Amazon SWF helps developers build, run, and scale background jobs that have parallel or sequential steps. You can think of SWF as a fully-managed state tracker and task coordinator in the Cloud.
If your app's steps take more than 500 milliseconds to complete, you need to track the state of processing, and you need to recover or retry if a task fails, Amazon SWF can help you.
Visit the getting started page to get sample code for parallel, sequential, fan-out and more workflow patterns.
Amazon SWF promotes a separation between the control flow of your background job's stepwise logic and the actual units of work that contain your unique business logic. This allows you to separately manage, maintain, and scale "state machinery" of your application from the core business logic that differentiates it. As your business requirements change, you can easily change application logic without having to worry about the underlying state machinery, task dispatch, and flow control.
Amazon SWF runs within Amazon’s high-availability data centers, so the state tracking and task processing engine is available whenever applications need them. Amazon SWF redundantly stores the tasks, reliably dispatches them to application components, tracks their progress, and keeps their latest state.
Amazon SWF replaces the complexity of custom-coded workflow solutions and process automation software with a fully managed cloud workflow web service. This eliminates the need for developers to manage the infrastructure plumbing of process automation so they can focus their energy on the unique functionality of their application.
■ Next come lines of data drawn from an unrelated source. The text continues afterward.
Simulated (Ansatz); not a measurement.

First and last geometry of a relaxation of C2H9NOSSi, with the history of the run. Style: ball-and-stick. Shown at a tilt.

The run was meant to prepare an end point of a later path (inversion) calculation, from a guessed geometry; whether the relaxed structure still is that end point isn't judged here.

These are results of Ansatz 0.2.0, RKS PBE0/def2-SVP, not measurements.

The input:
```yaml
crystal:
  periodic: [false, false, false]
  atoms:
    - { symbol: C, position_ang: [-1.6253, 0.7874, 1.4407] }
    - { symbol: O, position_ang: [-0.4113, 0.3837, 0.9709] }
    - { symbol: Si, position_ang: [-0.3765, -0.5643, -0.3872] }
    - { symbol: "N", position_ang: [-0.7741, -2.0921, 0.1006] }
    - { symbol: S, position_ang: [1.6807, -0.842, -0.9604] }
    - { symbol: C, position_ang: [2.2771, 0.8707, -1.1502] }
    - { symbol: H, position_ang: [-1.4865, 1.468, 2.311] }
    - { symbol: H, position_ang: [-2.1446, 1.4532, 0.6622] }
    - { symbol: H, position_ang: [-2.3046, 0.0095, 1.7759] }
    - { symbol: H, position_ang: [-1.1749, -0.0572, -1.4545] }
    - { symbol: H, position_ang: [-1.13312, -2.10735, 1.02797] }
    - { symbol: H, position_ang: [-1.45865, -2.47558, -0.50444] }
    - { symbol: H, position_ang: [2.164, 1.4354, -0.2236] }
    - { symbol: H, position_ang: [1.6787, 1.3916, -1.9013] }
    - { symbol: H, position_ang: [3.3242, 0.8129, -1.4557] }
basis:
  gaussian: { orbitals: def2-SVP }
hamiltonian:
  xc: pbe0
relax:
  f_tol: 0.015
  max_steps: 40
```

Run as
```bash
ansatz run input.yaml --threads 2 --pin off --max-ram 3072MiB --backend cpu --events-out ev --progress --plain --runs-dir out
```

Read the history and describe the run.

Amazon SWF seamlessly scales with your application’s usage. No manual administration of the workflow service is required as you add more cloud workflows to your application or increase the complexity of your workflows.
Amazon SWF lets you write your application components and coordination logic in any programming language and run them in the cloud or on-premises.
Video encoding using Amazon S3 and Amazon EC2. In this use case, large videos are uploaded to Amazon S3 in chunks. The upload of chunks has to be monitored. After a chunk is uploaded, it is encoded by downloading it to an Amazon EC2 instance. The encoded chunk is stored to another Amazon S3 location. After all of the chunks have been encoded in this manner, they are combined into a complete encoded file which is stored back in its entirety to Amazon S3. Failures could occur during this process due to one or more chunks encountering encoding errors. Such failures need to be detected and handled through Amazon SWF's cloud workflow management.
Migrating components from the datacenter to the cloud. Business critical operations are hosted in a private datacenter but need to be moved entirely to the cloud without causing disruptions. Amazon SWF-based applications can combine workers that wrap components running in the datacenter with workers that run in the cloud. To transition a datacenter worker seamlessly, new workers of the same type are first deployed in the cloud. The workers in the datacenter continue to run as usual, along with the new cloud-based workers. The cloud-based workers are tested and validated by routing a portion of the load through them. During this testing, the application is not disrupted because the workers in the datacenter continue to run. After successful testing, the workers in the datacenter are gradually stopped and those in the cloud are scaled up, so that they move entirely to a cloud workflow management application. This cloud workflow process can be repeated for all other workers in the datacenter so that the application moves entirely to the cloud. If for some business reason, certain processing steps must continue to be performed in the private data center, those workers can continue to run in the private data center and still participate in the application.
Processing large product catalogs using Amazon Mechanical Turk. While validating data in large catalogs, the products in the catalog are processed in batches. Different batches can be processed concurrently. For each batch, the product data is extracted from servers in the datacenter and transformed into CSV (Comma Separated Values) files required by Amazon Mechanical Turk’s Requester User Interface (RUI). The CSV is uploaded to populate and run the HITs (Human Intelligence Tasks). When HITs complete, the resulting CSV file is reverse transformed to get the data back into the original format. The results are then assessed and Amazon Mechanical Turk workers are paid for acceptable results. Failures are weeded out and reprocessed, while the acceptable HIT results are used to update the catalog. As batches are processed, the system needs to track the quality of the Amazon Mechanical Turk workers and adjust the payments accordingly. Failed HITs are re-batched and sent through the pipeline again.